|Google Patent: Using Usage Statistics in Search|
Dean, Henzinger, Bharat et al
| 9:29 am on Aug 5, 2005 (gmt 0)|
U.S. Patent Application dated September 5, 2002 bearing the names of a few of the usual suspects, with Google, Inc. as assignee:
|Dean, Jeffrey A.; (Menlo Park, CA) ; Gomes, Benedict; (Berkeley, CA) ; Bharat, Krishna; (Santa Clara, CA) ; Harik, Georges; (Mountain View, CA) ; Henzinger, Monika H.; (Menlo Park, CA) |
Methods and apparatus for employing usage statistics in document retrieval [appft1.uspto.gov]

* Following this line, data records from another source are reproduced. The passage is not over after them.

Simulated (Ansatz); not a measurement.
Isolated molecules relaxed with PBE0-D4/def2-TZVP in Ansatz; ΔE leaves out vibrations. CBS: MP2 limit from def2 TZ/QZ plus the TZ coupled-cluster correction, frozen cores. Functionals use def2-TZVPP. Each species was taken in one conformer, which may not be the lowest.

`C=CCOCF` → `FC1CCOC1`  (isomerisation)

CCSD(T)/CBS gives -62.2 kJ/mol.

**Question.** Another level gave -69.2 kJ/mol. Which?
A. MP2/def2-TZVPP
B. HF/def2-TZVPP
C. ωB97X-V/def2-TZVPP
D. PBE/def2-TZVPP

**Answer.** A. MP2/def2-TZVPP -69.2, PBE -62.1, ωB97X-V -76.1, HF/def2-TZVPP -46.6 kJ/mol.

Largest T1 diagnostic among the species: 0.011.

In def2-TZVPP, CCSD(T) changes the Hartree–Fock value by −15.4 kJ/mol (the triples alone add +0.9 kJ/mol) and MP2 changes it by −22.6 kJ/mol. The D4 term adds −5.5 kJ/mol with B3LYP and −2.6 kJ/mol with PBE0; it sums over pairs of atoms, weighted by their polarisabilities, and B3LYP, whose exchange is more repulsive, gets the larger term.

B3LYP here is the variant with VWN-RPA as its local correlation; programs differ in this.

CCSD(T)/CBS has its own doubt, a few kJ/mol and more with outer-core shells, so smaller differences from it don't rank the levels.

|Methods and apparatus consistent with the invention provide improved organization of documents responsive to a search query. In one embodiment, a search query is received and a list of responsive documents is identified. The responsive documents are organized based in whole or in part on usage statistics. |
Not to get too tin-foil-hattish, but we've all seen periodic click-tracking in the SERPs, so the data is obviously used for something. And we've been hearing of people with new sites having decent linkage appearing in the SERPs for a short time and then dropping down into oblivion, while others insist there's no sandbox, no time delay, no nothing - that it's just the optimization - because they don't experience the same thing.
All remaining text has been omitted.